Downsizing & Moving


Downsizing, it can be a good thing.

I’m starting out on a glorious adventure. As part of my preparation for this next hare-brained idea of mine, I’ve been busy giving away most of my belongings. Well, maybe not most, but a sizeable chunk.

The background story.

I’ve been struggling to find a farm internship that wants me, particularly at this time of year (Winter) and in the area I want to end up (Northern California). I have a long rant about breaking into the farm industry, but I’ll save that for another day. Suffice to say, I’ll be starting out with an unpaid internship for a couple months… and living in my parents’ guest room.

My original plan, spawned way back when there was a chance that I was going to land a Winter internship spot, was to put my stuff into self-storage. Right up until a few weeks before my move, this was still the plan. Then I had a moment of clarity, and changed the plan. I had been resisting getting rid of things. These are my belongings and I need to keep them, along with the oh-so-practical excuse: it’s expensive to re-buy furniture for an apartment/house.

I realized though, that if I could get rid of enough stuff – not everything, but a substantial amount – then I could skip self-storage and park my things at my parents’ house. This made sense on so many levels that I spent a sleepless night just thinking about how to do it. Decision made, I went about my task of downsizing methodically. I’m keeping my bed and dresser, they’re the biggest items but also the most expensive to replace. I’m keeping my dining room table, I can take it apart and it’s practically flat – thank you Ikea! Everything else was on the chopping block. Some I’ve decided to keep, most I’m letting go of.

What do you mean you’re not selling it?

I had two main options: sell everything online, or give it away. I’ve done garage sales before, and there was no effing way I was going to go down that route again (I was pretty much permanently traumatized). Selling online would work for big-ticket items, but I was looking at 20+ medium sized items. So I decided to just give most of the stuff away; it felt pretty good.

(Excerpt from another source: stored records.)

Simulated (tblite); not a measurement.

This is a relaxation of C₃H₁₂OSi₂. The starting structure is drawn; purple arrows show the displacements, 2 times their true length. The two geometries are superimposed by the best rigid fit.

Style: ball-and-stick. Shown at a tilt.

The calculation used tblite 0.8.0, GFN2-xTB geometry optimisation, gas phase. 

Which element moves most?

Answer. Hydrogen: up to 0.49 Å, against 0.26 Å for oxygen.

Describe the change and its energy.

One of my coworkers had recently moved into town, the only furniture she had was a mattress on the ground (been there, done that). It was awesome to help her furnish her apartment, and it was great knowing that the stuff I was getting rid of would be appreciated so much by someone else.

My mom helped me put things into a new perspective, she pointed out that giving things away is good karma. I normally think of karma as consequences for bad/negative actions, as in: that guy who just cut me off on the freeway is going to have bad karma. It was nice to think about good karma for a change.

Still purging, even after the move.

I was so proud of myself; I got rid of so much stuff! Or did I? When it came time to load up the UHaul, I was faced with a certain reality… I got rid of a ton of furniture, but not so much with the little things (you know, random stuff like paperwork and extra towels, oh-dear-lord why do I have so many towels?). There was nothing to be done at the last minute, everything got boxed and bagged and made the trip from Oregon down to SoCal.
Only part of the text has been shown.